Today’s operating companies are facing data and information overload.

Data overload comes from the exponential increase in the amount of data acquired by permanent sensors of all types. Data should be a blessing but they often turn out to be a curse, as one must pan for gold amongst the mountains of data stored in multiple historians. The consequence is that today’s engineers waste 50% of their time fighting with data, not using them, and the problem is growing.

To face dynamic data overload KAPPA developed Diamant Master. This clientserver solution dynamically gathers, smart filters and stores permanent sensor and production data and prepares it for analysis simply, quickly and largely automatically. Diamant Master is also a comprehensive surveillance tool that can create derived data, detect anomalous events and raise alarms.

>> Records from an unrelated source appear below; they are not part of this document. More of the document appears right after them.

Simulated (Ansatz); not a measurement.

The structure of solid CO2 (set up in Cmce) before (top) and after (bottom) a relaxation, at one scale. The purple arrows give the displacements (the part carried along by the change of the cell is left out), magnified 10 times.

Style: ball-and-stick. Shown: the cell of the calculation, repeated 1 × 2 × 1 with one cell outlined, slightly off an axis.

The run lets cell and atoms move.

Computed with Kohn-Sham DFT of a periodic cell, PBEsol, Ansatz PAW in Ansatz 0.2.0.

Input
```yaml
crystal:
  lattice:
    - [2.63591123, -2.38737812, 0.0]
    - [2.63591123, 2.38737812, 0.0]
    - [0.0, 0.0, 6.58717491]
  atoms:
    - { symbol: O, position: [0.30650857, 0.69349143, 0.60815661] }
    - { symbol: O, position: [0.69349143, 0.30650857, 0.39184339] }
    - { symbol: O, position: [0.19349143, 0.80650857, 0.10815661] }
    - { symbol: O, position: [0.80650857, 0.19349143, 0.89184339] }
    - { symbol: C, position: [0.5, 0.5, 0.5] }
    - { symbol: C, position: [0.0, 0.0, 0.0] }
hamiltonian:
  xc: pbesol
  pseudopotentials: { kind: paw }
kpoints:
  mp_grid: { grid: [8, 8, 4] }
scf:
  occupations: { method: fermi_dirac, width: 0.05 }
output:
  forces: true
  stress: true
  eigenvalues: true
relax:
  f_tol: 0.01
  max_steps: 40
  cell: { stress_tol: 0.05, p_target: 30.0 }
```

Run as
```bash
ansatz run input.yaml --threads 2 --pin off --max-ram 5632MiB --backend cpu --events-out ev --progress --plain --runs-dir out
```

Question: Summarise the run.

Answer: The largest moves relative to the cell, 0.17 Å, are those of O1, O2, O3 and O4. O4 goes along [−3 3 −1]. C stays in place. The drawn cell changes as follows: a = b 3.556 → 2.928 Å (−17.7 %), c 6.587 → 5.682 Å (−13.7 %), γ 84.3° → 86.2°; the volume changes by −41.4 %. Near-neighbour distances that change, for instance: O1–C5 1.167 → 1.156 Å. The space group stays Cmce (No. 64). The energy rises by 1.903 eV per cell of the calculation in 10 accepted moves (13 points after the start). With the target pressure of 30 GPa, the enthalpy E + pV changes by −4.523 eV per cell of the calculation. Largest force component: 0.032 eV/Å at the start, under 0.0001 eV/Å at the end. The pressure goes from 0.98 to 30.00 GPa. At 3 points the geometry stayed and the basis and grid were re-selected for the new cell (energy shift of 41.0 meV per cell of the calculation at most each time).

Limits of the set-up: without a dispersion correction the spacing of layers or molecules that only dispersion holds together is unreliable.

Coupled with data overload there is information overload. Using conventional tools there is simply no time for engineers to perform analyses and make decisions on all candidate data. Although this is still an area of active research, KAPPA today’s answer is Ecrin.

Ecrin is an integrated engineering suite that aims to be the best collection of analysis and modeling tools for reservoir dynamic data. Ecrin modules include pressure transient analysis (Saphir NL), production analysis (Topaze NL), fullfield history matching (Rubis) and well performance analysis (Amethyste).

Diamant Master and Ecrin provide what our users asked for: ergonomic tools that integrate, navigate and communicate within a single environment, cutting waste, time and training overheads.

Whenever a fluid is produced or injected into the reservoir, the diffusion produces changes in pressure and temperature that may be recorded in various places. Combine this data with the production and / or injection rate history and we have what we call Dynamic Data.

Not so long ago, dynamic data came only from well tests. Analysis comprised specialized plots and dedicated analytical models. For KAPPA, this was the time of Saphir, our then ‘welltest analysis’ software.

Today the sources of dynamic data are multiple and apply at various scales in time and space. Analyses are also more complex. Different methodologies have to be applied, sometimes using the same data, sometimes not. However, all these techniques apply to the same reservoir and wells, and the truth is in the data. The name of the game today is to build a puzzle from little pieces coming from everywhere.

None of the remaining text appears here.